Interpretation of Finance Bill 2021
Indirect tax
Central Goods and Service Tax
Extract
99. In the Central Goods and Services Tax Act, 2017 (hereinafter referred as the Central Goods and Services Tax Act), in section 7, in sub-section (1), after clause (a), the following clause shall be inserted and shall be deemed to have been inserted with effect from the 1st day of July, 2017, namely:––
“(aa) the activities or transactions, by a person, other than an individual, to its members or constituents or vice-versa, for cash, deferred payment or other valuable consideration.
Explanation.––For the purposes of this clause, it is hereby clarified that, notwithstanding anything contained in any other law for the time being in force or any judgment, decree or order of any Court, tribunal or authority, the person and its members or constituents shall be deemed to be two separate persons and the supply of activities or transactions inter se shall be deemed to take place from one such person to another;”.
113. In Schedule II of the Central Goods and Services Tax Act, paragraph 7 shall be omitted and shall be deemed to have been omitted with effect from the 1st day of July, 2017.
Interpretation
Section 7(1) defines the Scope of Supply. So, if any transaction is covered under this sub-section, it shall be treated as Supply.
Further, Clause (d) to sub-section (1) of Section 7 was substituted by sub-section (1A), which created a fiction under the statute which specifies ‘what is’ and ‘what is not’ to be treated as a transaction of supply of goods or a transaction of supply of service. As per this amendment, it was made clear that firstly, a transaction must be treated as a ‘supply’ under sub-section (1) and then, for the limited purposes of classification of supply, entries in schedule II must be referred.

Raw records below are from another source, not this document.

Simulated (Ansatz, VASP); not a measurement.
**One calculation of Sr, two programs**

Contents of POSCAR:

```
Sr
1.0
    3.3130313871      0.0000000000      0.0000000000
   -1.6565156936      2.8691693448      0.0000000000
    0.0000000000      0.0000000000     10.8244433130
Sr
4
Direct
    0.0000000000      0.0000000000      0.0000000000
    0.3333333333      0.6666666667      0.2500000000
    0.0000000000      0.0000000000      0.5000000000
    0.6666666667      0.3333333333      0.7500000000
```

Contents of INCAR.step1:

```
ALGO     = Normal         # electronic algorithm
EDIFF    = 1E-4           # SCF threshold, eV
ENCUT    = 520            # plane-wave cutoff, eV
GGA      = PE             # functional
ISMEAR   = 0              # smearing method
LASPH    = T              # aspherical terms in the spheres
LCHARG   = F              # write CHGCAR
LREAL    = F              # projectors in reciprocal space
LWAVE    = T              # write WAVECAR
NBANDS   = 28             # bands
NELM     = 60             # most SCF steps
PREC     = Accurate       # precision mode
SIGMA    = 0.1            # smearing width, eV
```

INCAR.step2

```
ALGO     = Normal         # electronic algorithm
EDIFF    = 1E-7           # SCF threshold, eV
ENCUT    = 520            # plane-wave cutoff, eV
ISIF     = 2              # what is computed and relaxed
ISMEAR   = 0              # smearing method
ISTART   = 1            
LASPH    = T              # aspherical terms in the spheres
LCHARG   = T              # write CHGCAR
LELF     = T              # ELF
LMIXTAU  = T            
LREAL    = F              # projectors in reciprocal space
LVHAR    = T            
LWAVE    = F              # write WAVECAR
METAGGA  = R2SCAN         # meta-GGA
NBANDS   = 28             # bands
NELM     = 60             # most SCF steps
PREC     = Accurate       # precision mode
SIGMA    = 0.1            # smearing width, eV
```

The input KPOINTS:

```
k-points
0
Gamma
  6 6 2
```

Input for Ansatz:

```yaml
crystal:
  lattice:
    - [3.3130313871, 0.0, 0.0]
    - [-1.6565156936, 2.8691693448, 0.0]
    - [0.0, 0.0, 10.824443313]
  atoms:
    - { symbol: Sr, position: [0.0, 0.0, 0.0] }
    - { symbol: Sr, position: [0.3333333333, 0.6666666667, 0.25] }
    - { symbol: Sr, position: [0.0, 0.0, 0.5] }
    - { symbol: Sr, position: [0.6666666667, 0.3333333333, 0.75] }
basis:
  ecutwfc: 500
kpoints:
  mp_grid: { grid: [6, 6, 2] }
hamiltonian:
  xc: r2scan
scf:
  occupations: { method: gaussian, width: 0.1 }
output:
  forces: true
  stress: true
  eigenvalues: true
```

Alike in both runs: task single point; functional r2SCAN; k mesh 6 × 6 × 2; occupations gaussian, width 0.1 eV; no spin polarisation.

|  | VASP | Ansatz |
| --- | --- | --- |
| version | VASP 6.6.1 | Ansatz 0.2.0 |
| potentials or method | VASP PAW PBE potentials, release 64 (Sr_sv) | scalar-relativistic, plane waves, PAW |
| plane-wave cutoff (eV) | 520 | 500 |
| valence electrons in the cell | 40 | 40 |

The omitted para as per Point 113 of Finance Bill was earlier a part of Schedule II, which was covered under Section 7(1A) but excluded from the direct definition of supply.
By omitting the para from Schedule II and adding it as Clause (aa) to section 7(1), the activities or transactions given by a person (other than an individual) to its members or vice-versa, for consideration shall now be treated as Supply.
This amendment has been inserted in the law retrospectively from 01st July, 2017.
Extract
100. In section 16 of the Central Goods and Services Tax Act, in sub-section (2), after clause (a), the following clause shall be inserted, namely:––
“(aa) the details of the invoice or debit note referred to in clause (a) has been furnished by the supplier in the statement of outward supplies and such details have been communicated to the recipient of such invoice or debit note in the manner specified under section 37;”
Interpretation
Sub-section (2) to section 16 of CGST Act, 2017 has an overriding effect to the entire act. It provides the mandatory conditions required to be fulfilled for availment of Input Tax Credit. If any condition is not fulfilled then ITC cannot be availed.
Extract of clause (a):
(a) he is in possession of a tax invoice or debit note issued by a supplier registered under this Act, or such other tax paying documents as may be prescribed;
As per the new clause, the supplier is required to report the Supply in his Statement of Outward Supplies (Presently, GSTR-1 and IFF) and file the same within due date. Once the return is filed, such Supply shall flow to the GSTR-2A and GSTR-2B of the Recipient.
As per this amendment, the recipient can take credit only after such supply flows to GSTR-2A/2B.
Another implication is that now sub-section (4) to Rule 36, which provides relaxation upto [105 per cent] of GSTR-2A may be omitted since Taxpayer will not be eligible to take credit if the Vendor has not uploaded his return/invoice in his GSTR-1/3B.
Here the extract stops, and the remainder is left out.